I am delighted the Assembly’s Public Accounts Committee has produced a damning report citing the “inexplicable decisions” of Welsh Government officials to pump over £9m into the failed Circuit of Wales project. Much of this money was spent on purchasing “consultancy” services from businesses owned by people associated with the firm behind the race track i.e. Heads of the Valleys Development Company.
The words “I told you so” are rather pointless but I set it all out for the committee in writing and with evidence two years ago and eventually went directly to the Wales Audit Office. Several people tried to prevent difficult questions from being asked. I faced months of legal threats and a complaint to the Parliamentary Commission for Standards for trying to expose this scandal.
The real lesson is that politicians and other commentators should be wary the next time somebody appears in a smart suit with a shiny video and a project guaranteeing to generate jobs and create a brighter future for all - if they can only be given a large amount of taxpayer’s money. We should be especially careful when their response to a difficult question is to head straight for their lawyers.

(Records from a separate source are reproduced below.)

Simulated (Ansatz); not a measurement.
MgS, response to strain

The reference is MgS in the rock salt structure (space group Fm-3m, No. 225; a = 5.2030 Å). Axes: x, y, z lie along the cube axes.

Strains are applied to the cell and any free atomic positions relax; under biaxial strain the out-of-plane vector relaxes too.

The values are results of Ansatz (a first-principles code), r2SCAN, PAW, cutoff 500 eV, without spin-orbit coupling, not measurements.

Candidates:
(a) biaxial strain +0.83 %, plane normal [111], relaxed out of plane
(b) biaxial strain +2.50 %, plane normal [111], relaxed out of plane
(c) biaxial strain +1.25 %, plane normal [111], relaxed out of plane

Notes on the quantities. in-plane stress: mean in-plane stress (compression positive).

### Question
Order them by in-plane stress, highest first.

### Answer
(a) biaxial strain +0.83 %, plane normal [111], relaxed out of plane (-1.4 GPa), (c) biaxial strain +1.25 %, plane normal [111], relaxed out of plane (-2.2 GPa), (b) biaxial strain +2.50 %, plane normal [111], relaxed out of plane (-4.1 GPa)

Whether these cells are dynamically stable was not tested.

Broadband coverage in rural Wales continues to be an issue. I recently took a cross-party group of MPs to the headquarters of BT’s Openreach division, which owns and maintains the infrastructure. We had a constructive meeting and discussed some of the engineering involved. It is straightforward enough in a classroom but less so outside. Be that as it may, too many communities are still waiting for an acceptable broadband speed. We were assured that more work is going to be carried out to further increase the number of connected homes and businesses. However, at the end of the process there will still be some isolated properties that cannot be connected and we have asked that these households are notified asap so they can make alternative arrangements using satellite or 4G technology.
It was a privilege to be at the former residence of Flight Sergeant Bill Townsend in Chepstow to commemorate the 75th anniversary of the Dambusters raid in which he took part. As the band finished playing the classic theme, a low roar grew in the sky and Britain’s last surviving Lancaster bomber flew overheard, dipping its wings in salute to those who defended our freedom.